Bryant Lange, of Ashburton, asks :-

How are ball bearings made?

David Aitchison, a mechanical engineer at the University of Canterbury, responded.

The raw material used in the manufacture of balls in ball bearings is a specially formulated grade of steel wire. Production of the balls from the wire is a relatively simple process comprising of the following steps.

Wire is fed from a decoiler through a guillotine where it is cut into predefined lengths. The resulting pellets are then pressed into balls between two hemispherical cups (dies). The balls then progress through two filing operations. The first removes the ridge (burr), left around the periphery of the balls at the die join line, while the second produces a close spherical form. After filing, the balls are heat treated (hardened and tempered) in automatic furnaces which in turn necessitates one final grinding operation to bring all the balls back to the same size. To conclude the manufacturing process finish lapping (metal polishing) takes place to obtain the correct dimensions, roundness and surface finish.
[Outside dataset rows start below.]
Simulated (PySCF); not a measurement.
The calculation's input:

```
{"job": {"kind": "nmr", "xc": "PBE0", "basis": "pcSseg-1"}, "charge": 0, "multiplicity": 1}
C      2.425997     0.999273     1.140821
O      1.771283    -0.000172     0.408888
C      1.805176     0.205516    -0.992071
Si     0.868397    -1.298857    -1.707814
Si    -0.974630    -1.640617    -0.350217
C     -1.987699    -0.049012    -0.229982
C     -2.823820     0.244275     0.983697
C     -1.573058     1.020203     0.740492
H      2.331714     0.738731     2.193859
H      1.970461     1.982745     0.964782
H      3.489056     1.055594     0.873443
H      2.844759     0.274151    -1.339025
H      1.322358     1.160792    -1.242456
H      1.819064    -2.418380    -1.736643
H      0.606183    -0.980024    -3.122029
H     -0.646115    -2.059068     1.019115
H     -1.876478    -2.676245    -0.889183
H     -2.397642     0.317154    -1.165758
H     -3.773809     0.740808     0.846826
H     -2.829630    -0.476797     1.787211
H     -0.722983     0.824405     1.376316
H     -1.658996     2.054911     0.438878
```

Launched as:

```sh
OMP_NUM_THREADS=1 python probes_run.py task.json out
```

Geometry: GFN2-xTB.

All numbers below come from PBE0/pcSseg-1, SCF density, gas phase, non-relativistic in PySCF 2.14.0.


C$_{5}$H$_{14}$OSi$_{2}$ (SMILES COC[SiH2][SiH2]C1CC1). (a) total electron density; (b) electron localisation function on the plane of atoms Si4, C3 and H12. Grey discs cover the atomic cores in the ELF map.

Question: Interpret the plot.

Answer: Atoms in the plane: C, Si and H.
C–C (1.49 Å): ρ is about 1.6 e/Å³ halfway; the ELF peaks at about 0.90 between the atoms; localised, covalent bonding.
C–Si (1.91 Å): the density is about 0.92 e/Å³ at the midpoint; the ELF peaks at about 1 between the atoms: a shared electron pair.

After cleaning, the balls are most frequently assembled into ball bearings comprising a cage, balls, inner and outer ring. Despite all parts having being manufactured to a high level of accuracy, small variations in size from one part to the next inevitably occur. Rather than try to eliminate these process dependant variations, which would make the bearings extremely expensive, the balls and rings are measured, grouped and matched for size - so that the assembled units meet the original design requirements. In this way 'small' balls may be fitted into 'large' rings or conversely 'large' balls into 'small' rings. The assembled ball bearings will however all perform equally and appear the same to the naked eye.